# Changing Between Thermodynamic Ensembles

Given a two-variable function $f(x,y)$ and its Legendre transform $g(x,f_y) = f - yf_y$ , there exists a simple identity between second-order partial derivatives of $f$ and $g$:

\begin{equation} g_{xx} - f_{xx} = - \frac{f_{xy}^2}{f_{yy}} = \frac{g_{x f_y}^2}{g_{f_y f_y}}. \end{equation}

Taking $f$ to be the Helmholtz free energy $F(T, V, N)$, and $g$ to be the Landau free energy $\Omega(T, V, \mu) = F - \mu N$ (Legendre transform of $F$ w.r.t. $N$), one obtains \begin{equation} \Omega_{VV} - F_{VV} = - \frac{F_{VN}^2}{F_{NN}} = \frac{\Omega_{V\mu}^2}{\Omega_{\mu\mu}}, \end{equation} from which an expression for the difference of the following two quantities can be derived: \begin{equation} \kappa_{NVT}^{-1} := -V \left(\frac{\partial P}{\partial V}\right)_{N,T} = V F_{VV}, \end{equation} \begin{equation} \kappa_{\mu VT}^{-1} := -V \left(\frac{\partial P}{\partial V}\right)_{\mu,T} = V \Omega_{VV}. \end{equation}

(Although OP considered $\kappa$ in the $NPT$ ensemble, the $NVT$ ensemble leads to the same quantity as well.)

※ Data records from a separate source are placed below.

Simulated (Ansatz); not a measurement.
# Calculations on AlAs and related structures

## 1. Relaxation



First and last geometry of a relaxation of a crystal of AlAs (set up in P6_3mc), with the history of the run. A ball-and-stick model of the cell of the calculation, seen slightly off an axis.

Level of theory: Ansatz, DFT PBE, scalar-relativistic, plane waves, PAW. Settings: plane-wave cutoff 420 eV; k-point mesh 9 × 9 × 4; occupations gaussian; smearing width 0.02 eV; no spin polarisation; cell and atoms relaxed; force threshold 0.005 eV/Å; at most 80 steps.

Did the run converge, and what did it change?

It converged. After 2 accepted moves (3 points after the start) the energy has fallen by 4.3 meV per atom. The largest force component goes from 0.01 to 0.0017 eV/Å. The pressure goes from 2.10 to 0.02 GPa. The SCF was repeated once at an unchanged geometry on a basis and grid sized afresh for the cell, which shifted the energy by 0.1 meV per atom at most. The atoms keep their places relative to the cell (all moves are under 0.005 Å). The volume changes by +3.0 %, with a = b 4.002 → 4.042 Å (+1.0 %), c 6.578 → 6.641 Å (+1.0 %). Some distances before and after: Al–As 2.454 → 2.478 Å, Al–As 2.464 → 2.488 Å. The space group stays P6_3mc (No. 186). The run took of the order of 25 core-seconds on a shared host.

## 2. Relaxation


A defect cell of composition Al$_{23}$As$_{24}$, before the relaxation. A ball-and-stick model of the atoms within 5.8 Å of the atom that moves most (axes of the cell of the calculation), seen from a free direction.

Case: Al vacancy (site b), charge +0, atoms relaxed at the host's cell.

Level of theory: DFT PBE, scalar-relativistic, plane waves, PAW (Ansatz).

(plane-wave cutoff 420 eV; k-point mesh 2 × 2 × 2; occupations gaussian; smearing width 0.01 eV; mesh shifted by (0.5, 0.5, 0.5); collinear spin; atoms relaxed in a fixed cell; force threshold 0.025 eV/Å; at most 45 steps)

Also, by setting $f = F(T,V,N)$, $g = G(T,P,N)$ (i.e., Gibbs free energy), $x = T$, $y = V$, and $f_y = -P$, one can derive the relation \begin{equation} C_P - C_V = T(-G_{TT} + F_{TT}) = \frac{VT\alpha^2}{\kappa}, \end{equation} where $\alpha = \frac{1}{V}\left(\frac{\partial V}{\partial T}\right)_{P,N} = G_{PT}/V$ and $\kappa = - \frac{1}{V}\left(\frac{\partial V}{\partial P}\right)_{T,N} = - G_{PP}/V$.

**Proof of the identity:**

Consider a twice-differentiable function $f(x,y)$ and its Legendre transform w.r.t. $y$:^{1}
\begin{equation}
g(x,f_y) := f(x,y) - f_yy.
\end{equation}
(Here, it is implicitly assumed that $y$ is expressed as a function of $x$ and $f_y$.) Notice that
\begin{equation}
\tag{1}
\label{a}
\frac{\partial f}{\partial x} \bigg|_{f_y} = f_x + f_y \frac{\partial y}{\partial x}\bigg|_{f_y} = f_x - f_y \frac{f_{xy}}{f_{yy}},
\end{equation}
where the last equality holds due to the triple product rule. We then have
\begin{equation}
g_x = \frac{\partial f}{\partial x} \bigg|_{f_y} - f_y \frac{\partial y}{\partial x}\bigg|_{f_y} = f_x,
\end{equation}
from which it follows that
\begin{equation}
g_{xx} = \frac{\partial f_x}{\partial x} \bigg|_{f_y} = f_{xx} - \frac{f_{xy}^2}{f_{yy}}.
\end{equation}
Here, the last equality is simply Eq. (\ref{a}) with $f$ replaced by $f_x$.
Noting that Legendre transformation of $g$ w.r.t. $f_y$ gives $f$, one can exchange the role of $f$ and $g$ on the above, which leads to
\begin{equation}
f_{xx} = g_{xx} - \frac{g_{xf_y}^2}{g_{f_yf_y}}.
\end{equation}

^{1} $f$ must be either a convex or a concave function of $y$ for the Legendre transformation to be well-defined.